THE CZECH REPUBLIC, Hungary, Poland and Slovakia have taken a step toward NATO integration by agreeing to a US Department of Defense (DoD) proposal to unify their respective air-defence and air-traffic-control systems.
As an incentive, the USA is offering $25 million over a two-year period in aid to help realise the programme.
Senior defence- and transport-ministry officials from the four countries, collectively known as the Visegrad, met earlier this month in Trencin, Slovakia, to discuss closer co-operation in the sphere of air-defence and air-traffic-control integration within the context of the DoD-sponsored Regional Airspace Initiative, originally proposed by US President Bill Clinton during the Prague summit held in 1994.
The conference was also attended by senior Pentagon officials who, when addressing the audience, underlined the Initiative's importance, stressing that it was not part of an effort to segregate the group from the Western security alliance.
"This offer is not intended to advocate a regional alliance among your four nations, nor is it intended to distract your attention away from NATO membership," said Emmett Paige Assistant US Secretary of Defence for Command, Control, Communication, and Intelligence.
Paige stated that, by jointly developing a modernisation strategy for regional-airspace management, the four nations will demonstrate their resolve to achieve stability through clearly defined co-operative relationships with their neighbours.
According to Paige, the Pentagon is prepared to set aside up to $25 million to help establish state-of-the-art national command centres in each of the four Visegrad nations.

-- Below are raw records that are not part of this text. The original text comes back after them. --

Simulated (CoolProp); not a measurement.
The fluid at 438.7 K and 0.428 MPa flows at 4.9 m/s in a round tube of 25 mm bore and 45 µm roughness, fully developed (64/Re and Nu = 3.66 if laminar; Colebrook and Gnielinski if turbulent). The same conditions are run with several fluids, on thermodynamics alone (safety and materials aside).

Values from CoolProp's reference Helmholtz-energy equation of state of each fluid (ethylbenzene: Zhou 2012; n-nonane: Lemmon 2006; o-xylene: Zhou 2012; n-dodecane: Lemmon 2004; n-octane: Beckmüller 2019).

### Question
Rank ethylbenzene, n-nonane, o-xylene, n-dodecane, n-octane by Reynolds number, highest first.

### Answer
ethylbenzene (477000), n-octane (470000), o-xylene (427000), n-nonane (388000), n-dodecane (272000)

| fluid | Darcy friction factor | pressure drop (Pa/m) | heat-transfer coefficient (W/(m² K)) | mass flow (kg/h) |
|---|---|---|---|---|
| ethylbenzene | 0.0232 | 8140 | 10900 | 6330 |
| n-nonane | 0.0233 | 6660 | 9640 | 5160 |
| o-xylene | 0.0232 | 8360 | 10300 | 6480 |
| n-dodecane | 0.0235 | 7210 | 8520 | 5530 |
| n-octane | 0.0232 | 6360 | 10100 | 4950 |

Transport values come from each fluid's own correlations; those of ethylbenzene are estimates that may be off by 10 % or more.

He stressed, however, the need for the four states to take the initiative immediately by making critical investment decisions which are the cornerstone of inter-operability with Western European countries.
The Assistant US Defence Secretary urged the defence and transport ministries to change aviation laws, and adopt Western standards for civilian control of airspace during peace time.
He also encouraged country representatives to begin funding programmes that would equip military aircraft with NATO-compatible transponders for improving flying safety.